What Makes a Photo Easy — or Hard — to Read?
Browsing photography feedback threads on Reddit has taught me a lot about what separates a strong photo from a weak one. The biggest factor? Readability.
A good photo is easy to read. The subject is clear and well-isolated from its surroundings. Secondary elements — like a winding path leading toward the subject — may exist to support the composition, but they never compete for attention. Everything in the frame serves a purpose.
A bad photo, by contrast, is confusing. There might be several competing subjects with no clear hierarchy. The main subject could be partially obscured — hidden behind a branch or lost in a cluttered background. Worse, something at the edge of the frame — a partially cropped object, a bright light source — pulls the eye away from where it should be.
In all these cases, I find myself guessing at the photographer's intention. Sometimes you can sense what they were going for, even if it didn't land. Other times, the image is a mystery. Either way, it feels incomplete.
Photography Is the Craft of Communicating Intention
This frustration led me to a realization: photography is fundamentally about making your intentions visible.
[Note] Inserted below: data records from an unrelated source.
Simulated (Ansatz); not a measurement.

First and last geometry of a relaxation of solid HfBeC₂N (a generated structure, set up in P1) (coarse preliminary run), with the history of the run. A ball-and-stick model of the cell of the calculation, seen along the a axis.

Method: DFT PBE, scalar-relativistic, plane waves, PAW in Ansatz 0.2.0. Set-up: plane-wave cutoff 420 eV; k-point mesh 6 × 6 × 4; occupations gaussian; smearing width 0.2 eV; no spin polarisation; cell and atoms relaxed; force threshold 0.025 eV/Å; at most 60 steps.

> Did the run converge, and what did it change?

Take the simplest scenario — you're standing in front of a beautiful scene and you want to capture it. That desire alone doesn't make a great photo. You have to work to communicate it:
Walk around to eliminate distracting elements like trash cans or signage.
Find leading lines — a row of street lights, a fence, a road — that guide the viewer's eye toward your subject.
Check your edges. A bright billboard or a stray arm creeping into the corner can silently hijack a viewer's attention.
Every decision you make — where you stand, what you include, what you cut out — is a way of saying: this is what I saw, and this is why it mattered.